Caving and snorkeling was an amazing experience. Our tour guide Teitur was the best guide ever ! He made the experience even more enjoyable. We went snorkeling first to experience the morning colours of Silfra. The dry suit was extremely uncomfortable for me but Jack, the guide for snorkeling, put me at ease with my many concerns ! He was so helpful & friendly. The colours of Silfra was beautiful. After, we went caving with Teitur which was just epic - an amazing experience & I was buzzing after we emerged from the cave. I would recommend taking durable, extra clothes & an underwater camera
Putting on the suit in the cold, was the worst, but the underwater view was well worth it, even when a bit of water got into my suit, the proffesionals were there to guide me and asure me i would be fine. The hot chocolate helped too! Wal was our tour guide, and he was awesome! Thanks to the "Guide To Iceland" Crew for one of the best experiences in my life!
The water was very cold but the scenery was incredible. I very much enjoyed seeing the two continents meet. The lava tube was very interesting too. I can recommend this tour.

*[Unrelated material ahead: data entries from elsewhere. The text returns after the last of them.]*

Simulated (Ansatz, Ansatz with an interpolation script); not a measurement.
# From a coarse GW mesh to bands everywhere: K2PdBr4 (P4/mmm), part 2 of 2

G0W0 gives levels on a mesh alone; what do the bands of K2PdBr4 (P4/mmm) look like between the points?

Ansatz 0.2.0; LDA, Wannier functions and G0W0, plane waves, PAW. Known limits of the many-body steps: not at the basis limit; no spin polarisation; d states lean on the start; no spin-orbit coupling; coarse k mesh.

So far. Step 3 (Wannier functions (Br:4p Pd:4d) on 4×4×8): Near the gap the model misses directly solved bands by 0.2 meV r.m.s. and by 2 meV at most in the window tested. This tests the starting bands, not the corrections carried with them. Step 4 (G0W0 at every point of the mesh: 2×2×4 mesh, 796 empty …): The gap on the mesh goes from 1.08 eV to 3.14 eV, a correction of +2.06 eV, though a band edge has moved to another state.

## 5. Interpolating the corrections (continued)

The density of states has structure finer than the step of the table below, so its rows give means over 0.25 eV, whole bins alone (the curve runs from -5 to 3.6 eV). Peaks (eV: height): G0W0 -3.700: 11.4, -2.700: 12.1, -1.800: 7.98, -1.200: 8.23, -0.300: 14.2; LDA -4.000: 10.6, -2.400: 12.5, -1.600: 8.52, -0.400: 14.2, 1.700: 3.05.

Awesome excursion! About 30-40 minutes "actual" time in the water. Visibility is amazing! The guides (Wal, Juan, and Hermes) are great! The scenery around the lake is pretty cool. The worst part was putting on the suit outdoors as it was very windy and cold. The best part was jumping in the water and getting to experience snorkeling between the two continents. No need to clear your snorkel as the water is so clean you can just drink any water that gets in. The only body part that really gets cold would be your lips. The less you move your hands, the warmer they stay. Takes about an hour to get there from Reykjavik. The caving tour is cool. However, you go to Leidarendi cave and not Gjábakkahellir...At least in the winter time. The good thing is that Leidarendi is only 20 minutes from Reykjavik.